The words on the back of a parka pledged allegiance to The Slice of Cherry Pie Club. That deliberate echo of “Twin Peaks” made the message clear: Innocence is not what it seems. That notion loaned an ironic subtext to the slogans with which Takahashi strewed his clothes: Total Youth, Unbroke Innocence, Be Aggressive Passive…Aggressive. Plus the one that came printed on the invitation, We are Infinite. It bugged me until the very end of the show, when a young male voice made a poignant confession of undying love which ended with the words “We are infinite”. The penny dropped. “The Perks of Being a Wallflower”!

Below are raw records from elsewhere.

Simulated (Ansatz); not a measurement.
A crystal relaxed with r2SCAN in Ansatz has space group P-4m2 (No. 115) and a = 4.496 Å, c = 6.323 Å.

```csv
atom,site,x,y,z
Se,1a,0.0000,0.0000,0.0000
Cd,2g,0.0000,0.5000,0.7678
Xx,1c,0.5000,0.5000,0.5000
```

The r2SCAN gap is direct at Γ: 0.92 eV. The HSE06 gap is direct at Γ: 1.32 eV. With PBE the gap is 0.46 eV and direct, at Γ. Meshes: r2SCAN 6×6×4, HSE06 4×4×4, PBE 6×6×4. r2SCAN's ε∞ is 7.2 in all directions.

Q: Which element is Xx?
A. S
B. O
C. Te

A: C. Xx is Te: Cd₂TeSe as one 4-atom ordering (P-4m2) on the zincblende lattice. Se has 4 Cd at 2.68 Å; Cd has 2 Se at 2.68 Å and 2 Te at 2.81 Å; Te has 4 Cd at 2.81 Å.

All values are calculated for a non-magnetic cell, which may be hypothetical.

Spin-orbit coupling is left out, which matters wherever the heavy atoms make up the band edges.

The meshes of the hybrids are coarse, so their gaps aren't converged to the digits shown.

Takahashi’s models looked like any of the girls from any of that type of movie. Like Sadie Sink. Breathtakingly young. That made a passage of black clothes, dressy but funereal, all the more unsettling. It made me think of what breathtakingly young children just went through at Marjory Stoneman Douglas High School in Parkland, Florida. Takahashi had planned his collection before that school shooting, but remember, there are no coincidences. In the light of how those children have mobilised since the tragedy at their school, it was hard to see Takahashi’s finale – his young models led by Sadie, walking out to the tune of Bowie’s “Heroes” in a uniform of parkas and wellies branded We Are Infinite – as anything other than an endorsement of their bravery, their resilience and their solidarity, which, on March 24, they will share with their peers across America in the “March for Our Lives”. It was all the more moving for being so unexpected.